Climate change will soon overtake human conflict as the biggest global threat to life
In January 2023, the World Economic Forum listed climate change as the cause of the top six most severe risks to the planet over the coming decade. Tobias Ellwood MP, former chair of the Defence Committee, considers the role of climate change in future conflict.
When it comes to global security, threats from China and Russia may top the list, but soon they will be completely overshadowed by the impact climate change will have on our collective ability to maintain a semblance of global order.
As David Attenborough warns, climate change now impacts every corner of our planet. “These threats do not divide − they are threats which should unite us. No matter from which part of the world you come − for they face us all.”
The wider consequences of climate change are not disputed: ice caps are melting, sea levels are rising, more volatile and testing weather patterns are emerging. The penny has yet to drop on the repercussions these dramatic changes will have on the government’s ability to protect, feed and power towns and cities as the world competes for ever sparser resources.
“It is inevitable that our armed forces will need to contend with climate-driven instability and conflict”
Consider the ripple effect war in Ukraine has had on energy, food, migration, continental security, and indeed geo-politics. These challenges will pale into insignificance as half the world’s population, living in environments that are highly vulnerable to climate change, frantically compete for those fewer resources. Increased desertification will see parts of Africa and the Middle East become uninhabitable leading to biblical scales of migration.
The normalisation of violent weather will place demands on security forces which they are currently ill-prepared to handle. This summer the RAF’s largest runway at Brize Norton temporarily closed due to the tarmac melting. Rising sea temperatures in the Middle East and the Caribbean already restrict the Royal Navy surface fleet from operating because ships’ engines cannot be kept cool enough.
Here in the United Kingdom, we recently enjoyed the five hottest consecutive September days on record. Are we ready for the five rainiest days in November, or the five snowiest in February? It is inevitable that our armed forces will need to contend with climate-driven instability and conflict. The Ministry of Defence needs to factor climate change into its long-term thinking. We need to ensure not just our equipment, but how we train and fight, is future-proofed to ensure our armed forces can operate effectively as more extreme climatic conditions and temperature ranges deteriorate.

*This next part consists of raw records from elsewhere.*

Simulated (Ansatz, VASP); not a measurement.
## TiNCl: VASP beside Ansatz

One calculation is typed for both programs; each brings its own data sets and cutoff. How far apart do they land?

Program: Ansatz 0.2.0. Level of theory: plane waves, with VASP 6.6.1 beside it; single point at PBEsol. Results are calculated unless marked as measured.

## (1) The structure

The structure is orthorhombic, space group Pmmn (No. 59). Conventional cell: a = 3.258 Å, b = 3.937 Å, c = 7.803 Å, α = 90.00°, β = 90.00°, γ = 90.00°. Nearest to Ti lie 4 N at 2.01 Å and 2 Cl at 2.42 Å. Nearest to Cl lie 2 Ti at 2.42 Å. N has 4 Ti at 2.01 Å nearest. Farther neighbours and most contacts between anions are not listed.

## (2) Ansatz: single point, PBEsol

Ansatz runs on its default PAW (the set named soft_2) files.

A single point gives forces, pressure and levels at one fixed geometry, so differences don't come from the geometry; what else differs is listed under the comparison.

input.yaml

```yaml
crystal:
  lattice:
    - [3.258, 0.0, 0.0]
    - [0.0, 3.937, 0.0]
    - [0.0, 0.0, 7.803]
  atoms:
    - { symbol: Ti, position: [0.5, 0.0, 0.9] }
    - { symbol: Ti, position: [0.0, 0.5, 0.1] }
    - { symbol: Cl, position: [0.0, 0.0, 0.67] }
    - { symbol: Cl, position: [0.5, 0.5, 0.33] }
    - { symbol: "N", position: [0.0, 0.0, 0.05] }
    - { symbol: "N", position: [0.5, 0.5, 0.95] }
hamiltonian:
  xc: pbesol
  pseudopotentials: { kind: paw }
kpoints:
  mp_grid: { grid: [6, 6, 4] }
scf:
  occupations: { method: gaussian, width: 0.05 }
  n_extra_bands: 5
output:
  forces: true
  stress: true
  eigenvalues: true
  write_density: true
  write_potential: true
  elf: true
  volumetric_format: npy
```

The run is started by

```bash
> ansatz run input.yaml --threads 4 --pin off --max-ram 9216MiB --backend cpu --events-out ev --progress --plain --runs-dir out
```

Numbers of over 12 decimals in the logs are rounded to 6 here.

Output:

Warmer oceans and melting ice mean that, in 15 to 20 years, it is estimated the Arctic will be comparatively ice-free in the summer. New transit routes will open in the High North, allowing countries such as Russia easy and quick routes into northern Europe and North America. The potential for international trade and the exploration of critical minerals in this region will create a rush, with countries clamouring for access. Yet presently, our navy is too small to assume any further operational challenges.
This year looks set to be the hottest year on record, and the pressures of climate change means that we will have to adapt faster than ever before. The way forward is clear. Preparing now to improve our resilience will help us be ready for the inevitable problems ahead.
Given the depreciating international threat picture, many of us have long argued for an increase in defence spending to protect our ever-exposed economy. Climate change now strengthens this call.
Climate change will not wait for us to catch up: if we fail to prepare, we will be living in a very uncertain world indeed.